When you reach the small town level, you’ll now fly through the town requirements as you now only need planks, wealth, and spare lumber to upgrade everything. The church will also need stone but that’s not an issue. From here, accrue the burgage plots wealth, to buy goods you’re missing at trading posts, and continue with sheep population growth, farmhouse growth, and farmhouse workers. In a population of about 300, we have about 40 farmer families working, which is enough to sustain the barley needs for ale, along with food supply needs and flax for the weavers. You should also now have a solid clothing industry from all the flax and wool you get.
Trade Strategy¶
The Trade strategy operates very differently to the opening farming strategy, as you can focus more on buying drastically cheaper goods and selling for profit to sustain needs. The benefits of this build are:
- Two key trade developments you need to do it, meaning this strategy only needs a medium-sized village to get going, compared to the farming’s peak at the small-town level.
- You’ll make lots of good from trading posts, and not need high populations to generate wealth.
- Easier to trade for what you need due to dramatically cheaper prices.
- Easier to produce extremely higher-tier goods like plate armor due to spare developments.
However, it has some cons:
- Slower and more automated playstyle.
- Farming fertilization is dramatically slower.
With that said here’s a closer look at the build and its needs to get going.
Trade Build Order and Research Needs¶
The first development needed is Trade Logistics, then followed by better deals. Trade lowers the price of all trade routes to 25 wealth, with Better Deals reducing all prices of materials by ten. This makes it incredibly easy to buy base goods for cheap, and then convert them into high-grade materials for town supply for profit. There’s quite a bit of flexibility on what you can make with your industries.
Be warned that this build does have the mechanic of an oversupply of goods in the market. This massively nerfs the prices of certain items on the marketplace, meaning you will need to diversify stocks from time to time. It does make it hard to write an in-depth build order. So, we’ll start off with the basics, and you can divert as needed with a few different ideas to get you going.
- Build a farmhouse around February time, and prepare three families to work a 2-morgan-sized farm for wheat.
- Continue building burgage plots over time to get around 15-20 families.
- Continue collecting basic materials as you were with your first year and prepare for harvest.
- Add more population to logistics.
- Build a wooden church for approval rating improvements.
- Create a trading post and assign one family to it.
- Assign an Oxen to work the trading post in the advanced tab to speed up supply.
- Sell excess wood you’ve been gathering for some extra pocket money.
- Upgrade burgage plots as appropriate.
- Build a bowyer extension at a burgage plot to produce war bows for archer units required for basic defense.
- Keep a steady supply of planks for warbows, and sell the rest for profit.
- Identify any market surplus issues and avoid trading them.
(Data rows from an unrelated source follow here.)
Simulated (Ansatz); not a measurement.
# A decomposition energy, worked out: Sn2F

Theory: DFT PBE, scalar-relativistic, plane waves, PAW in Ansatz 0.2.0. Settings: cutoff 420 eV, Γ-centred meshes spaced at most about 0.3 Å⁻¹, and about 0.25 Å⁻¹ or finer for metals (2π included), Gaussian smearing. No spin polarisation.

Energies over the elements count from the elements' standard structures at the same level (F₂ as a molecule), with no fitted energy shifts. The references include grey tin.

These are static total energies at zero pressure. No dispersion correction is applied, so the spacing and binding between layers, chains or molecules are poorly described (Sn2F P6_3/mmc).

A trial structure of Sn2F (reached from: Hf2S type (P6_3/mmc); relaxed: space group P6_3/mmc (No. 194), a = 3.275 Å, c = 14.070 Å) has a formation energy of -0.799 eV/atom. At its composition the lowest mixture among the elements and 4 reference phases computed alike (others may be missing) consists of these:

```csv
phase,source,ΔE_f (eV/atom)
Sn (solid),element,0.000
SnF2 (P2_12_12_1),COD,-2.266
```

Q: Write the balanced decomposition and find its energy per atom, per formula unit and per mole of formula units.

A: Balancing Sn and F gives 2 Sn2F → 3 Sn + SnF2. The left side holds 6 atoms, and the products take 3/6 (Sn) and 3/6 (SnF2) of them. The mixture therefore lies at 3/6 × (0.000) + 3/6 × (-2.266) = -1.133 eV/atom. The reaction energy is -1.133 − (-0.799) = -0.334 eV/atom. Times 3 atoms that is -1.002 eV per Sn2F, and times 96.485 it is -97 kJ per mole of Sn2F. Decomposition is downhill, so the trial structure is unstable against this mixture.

- Start building any industry building and any related Artisan extensions to start producing refined goods. Sell excess goods to traders and keep some for your marketplace needs. You should sell every three of four items you make to maintain profit margins and approval rating needs.
- Use profits to purchase the goods you need to advance burgage plots.
- Create more extensions for veg, eggs, goats for more food variety on the market to lower costs.
- Use spare hide from hunting and goat sheds to create leather for your market stall needs. You can also create shoes at cobblers to hit the other requirement from clothing stalls for your burgage plot level up requirements. You’ll make shoes using this strategy, rather than cloaks or clothes.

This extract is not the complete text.